On Palisades days, the deliverers would meet at the chaperoned bus in late afternoon, and be handed tickets for rides and for food stands. "But they also had a restaurant there," Beattie said, "and because we had paper routes, we had money. So we would go sit in the restaurant and maybe get a pizza and watch the [live music] shows from in there."

That included concerts hosted by fabled New York DJ Cousin Brucie, said Beattie, who remembers seeing Frankie Valli and the Four Seasons , the Shirelles and Paul Revere and the Raiders — just a few of the countless major names to play there.

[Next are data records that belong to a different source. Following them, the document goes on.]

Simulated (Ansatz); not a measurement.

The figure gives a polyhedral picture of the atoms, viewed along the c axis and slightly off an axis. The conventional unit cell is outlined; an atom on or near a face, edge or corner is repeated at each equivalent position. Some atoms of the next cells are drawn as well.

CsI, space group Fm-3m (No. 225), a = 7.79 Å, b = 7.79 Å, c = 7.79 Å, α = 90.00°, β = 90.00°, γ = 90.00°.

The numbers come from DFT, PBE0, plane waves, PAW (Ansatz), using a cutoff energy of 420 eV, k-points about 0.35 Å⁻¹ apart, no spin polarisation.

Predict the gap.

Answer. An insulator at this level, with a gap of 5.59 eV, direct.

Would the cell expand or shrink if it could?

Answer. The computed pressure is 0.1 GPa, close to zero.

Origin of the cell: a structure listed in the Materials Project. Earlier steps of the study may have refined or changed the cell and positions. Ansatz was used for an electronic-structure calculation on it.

It was a widely known thing: ‘Hey, you can get in through this broken fence!'

-Marian Mastrorilli, 63, a Huntington musician and office administrator for SUNY Maritime College in the Bronx

And it wasn’t just Newsday who rewarded kids with free trips to Palisades. Rich Kolker, 70, a retired computer programmer and foreign-service officer who now lives in Ashburn, Virginia, would go courtesy of Huntington High School.

"We did a big musical production every year with the drama students and choral students and anybody else who wanted to try out," he said. "We would do four shows and we sold tickets and always made money. So with the money we made from selling tickets, the school about three or four weeks later would pile everybody into school buses and drive out to Palisades Amusement Park. Everybody would get a big sheet of ride tickets."

But the most important thing to come out of those trips for him was the kitchen witch.

At an air-rifle concession, he had won "this little plastic witch on a broom. I didn't have any idea what it was. And I brought it home and showed it to my mom, who said, ‘Oh, that's a kitchen witch,’" a folk-art good-luck object. "And she took it and hung it up in her kitchen."

After a pause he added, "I just lost my mom this past October. But the witch was there till the day she died." Beattie has kept it since.

The Palisades dream ended on Sept. 12, 1971. Irving Rosenthal, the surviving brother, sold the property that year to a developer. Condominium towers now stand where the whoops and screams of delighted children, most since grown and gone, used to waft along the Hudson.